Agashiyan is a very unique high rise office development in the rapidly urbanizing city of Ahmedabad, India, designed by Sanjay Puri Architects. Its form and premise are both adventurous and refreshingly different. The architects started by carving out the form from an offset of the shape of the site, ensuring that the building maximised the limited space on offer, placing the proverbial square peg in a square hole.
As with most commercial developments, Retail spaces line the unified ground floor of the building to maximise the traffic of the site which sits at the junction of two arterial city roads, but as the structure begins to rise, it starts to get interesting.
Per, the clients request, small offices ranging from 100 -300 sqm were required on every level. The execution of this requirement saw the architect creating 5 individual towers sitting on a unified ground floor, each of the required area (as opposed to one large expanse of floor space) then staggering the blocks by shifting the each floor inwards as the tower rises. This also allowed them create stacked corridors inspired by organic city street networks, a sharp contrast to the long central ones that are typical of generic highrise design. The approach created ensured these corridors or 'streets' if you will were both naturally ventilated and well lit. It also eliminated the usual narrow rectilinear tower to create a geometrically dynamic form.
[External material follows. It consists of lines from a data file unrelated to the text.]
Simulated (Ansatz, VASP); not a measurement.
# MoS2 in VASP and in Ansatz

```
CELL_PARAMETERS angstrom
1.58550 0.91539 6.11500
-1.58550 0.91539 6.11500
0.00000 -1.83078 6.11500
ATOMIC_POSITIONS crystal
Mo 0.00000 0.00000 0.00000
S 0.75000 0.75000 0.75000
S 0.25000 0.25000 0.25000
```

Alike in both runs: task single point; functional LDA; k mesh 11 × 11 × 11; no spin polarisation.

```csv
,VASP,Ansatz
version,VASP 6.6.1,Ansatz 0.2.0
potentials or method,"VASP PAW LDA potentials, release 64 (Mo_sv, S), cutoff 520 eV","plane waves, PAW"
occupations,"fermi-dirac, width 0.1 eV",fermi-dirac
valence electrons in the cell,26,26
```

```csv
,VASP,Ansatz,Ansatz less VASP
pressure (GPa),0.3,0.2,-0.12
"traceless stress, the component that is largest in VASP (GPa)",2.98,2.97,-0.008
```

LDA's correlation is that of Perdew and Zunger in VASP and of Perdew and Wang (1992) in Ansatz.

This form also allowed the architect include open landscaped spaces in the form of terraces for each floor. These terraces offer the experience of low rise development within a high rise context as they allow users connect with the outdoors, something not typical for this building typology. Further more, the terraces were oriented to the North of the site to curtail excessive heat gain into the offices from the south which happens to be the location of the main road into the building. It would've been nice to have the view of a terrace lined facade welcome users into the site, but comfort trumps vista. To further maximise the internal spaces created from the staggering form, communal landscaped areas were including of specific levels. This literally breathes new life into the spaces outside of the designated office areas. Landscaped rooftop terraces also feature atop each tower with adjustable solar panels lining a the louvered roof structure to maximise the solar potential of the city. Altogether, the landscaped spaces generated in the design of the building were about 2 times the size of the plot. This is a very welcome development as average temperatures in the city get to an excess of 35°C, thus, the cooling effect of the landscaped areas would play a vital role in dropping the temperature of the building.